When I need to quiet the demons in my head — and believe me, they are loud — I walk.

Usually some form of a hike. And a hike for me is anything in dirt form that tilts slightly uphill.

In Studio City we have this canyon called Fryman that I and many others hike (again, a tilted hill). I mean, this is not Israel’s Masada mountain we’re climbing—now that’s a hike. I know because I did it.

But in sunny Studio City where the streets are flat and the hopeful actresses aren’t, we consider Fryman Canyon one of our very best hiking areas. I usually toss on my sweats, a pair of sneaks, torn shirt, grab my dog (who looks way better than me) and we hit it.

On this particular day I really needed to meditate on my walk. Clear my head. Quiet the voices that were telling me I was going to be homeless soon if I didn’t get a gig and my daughter will have to live with my ex, and soon she won’t remember who I am, and I will be walking the streets carrying around an old, torn wallet-sized photograph of the daughter I once had but lost because my Pauly Shore movie residuals finally ran out.


Now, I don’t walk with an iPod or headset or cell phone or any other gadget. Just me, the dog and my car keys. I seek silence. I seek the sounds of nature, wind, birds, distant dogs.  Just silence, so I can get centered again, remove the fear of life, and return home a better, stronger, saner, skinnier, sweeter mom, woman.

On this day the hill much to my relief was fairly empty.

Walking, walking, clearing, clearing … Go away demons, Quiet down, demons. You’re only my fear and ego talking, demons. … Walking, walking … Hey, I’m starting to feel something, hear something. Is it God? Are you there? Are you here to tell me it’s all going to be okay, just keep putting one foot in front of the other? … Yes, I feel it. I feel the wave of serenity just beginning to wash over me, I feel the sensation of calm beginning to….


HUH? That is not God talking. No, coming from behind loud, heavy breathing guy starts sharing to his buddy in enormous detail throughout the rest of my hike, all about the bloody event that took place on his scrotum.  The size of the tick, the even bigger size of the needles used to remove the tick, the blood, the pain, the screaming, the never in his life did he think he would see his ball look so black and blue and bloody….
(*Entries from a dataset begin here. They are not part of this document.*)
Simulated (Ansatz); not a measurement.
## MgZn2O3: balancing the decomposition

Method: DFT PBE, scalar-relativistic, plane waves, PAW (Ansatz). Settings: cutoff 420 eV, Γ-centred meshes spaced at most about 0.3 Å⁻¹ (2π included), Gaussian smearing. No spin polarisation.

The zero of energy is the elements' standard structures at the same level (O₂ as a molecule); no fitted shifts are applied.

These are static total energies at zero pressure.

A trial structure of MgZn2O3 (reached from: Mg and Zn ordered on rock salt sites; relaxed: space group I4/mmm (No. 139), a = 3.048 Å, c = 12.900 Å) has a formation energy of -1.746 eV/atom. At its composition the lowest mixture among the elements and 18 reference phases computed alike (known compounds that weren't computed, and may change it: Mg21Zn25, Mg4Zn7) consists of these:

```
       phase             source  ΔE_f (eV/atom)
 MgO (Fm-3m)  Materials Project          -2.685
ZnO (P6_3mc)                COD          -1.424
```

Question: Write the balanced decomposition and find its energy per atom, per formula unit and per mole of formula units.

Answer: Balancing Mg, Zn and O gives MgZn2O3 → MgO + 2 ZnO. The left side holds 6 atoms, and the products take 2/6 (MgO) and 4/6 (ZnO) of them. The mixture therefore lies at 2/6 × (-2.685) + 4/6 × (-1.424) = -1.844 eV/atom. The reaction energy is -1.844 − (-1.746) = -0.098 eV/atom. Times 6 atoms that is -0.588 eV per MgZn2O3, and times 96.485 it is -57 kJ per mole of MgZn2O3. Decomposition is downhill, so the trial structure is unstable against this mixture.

Oh, lord, please help me.  Get me the hell off this mountain.  Yes, it had now become a mountain. I felt like I was never going to reach the top and find my way down. This was far more difficult than Masada. This was a form of torture I was not prepared for. To spend an entire hike listening to the gory details of this man’s ball attack was not exactly what I thought I’d be hearing.

And yet, miraculously, something happened, something beyond my control. Something I could not have planned or expected. As I was finally hitting the top of the hill it dawned on me…

My fear had been lifted.

I was no longer homeless, childless, jobless, talentless. Suddenly, I was acutely aware of how absolutely abundant my little tick-free life was. And even better — I was laughing.

I mean, tears-running-down-my-face laughing. Was it the walk? Was it God? Or was it…  a stranger’s tale?

I don’t know. All I did know was that I was okay. Everything was going to be okay. I skipped all the way down the hill with my dog, never looking back, never seeing the face of the man whose tick attacked ball had done what I could not do alone.

Told my demons to go take a hike.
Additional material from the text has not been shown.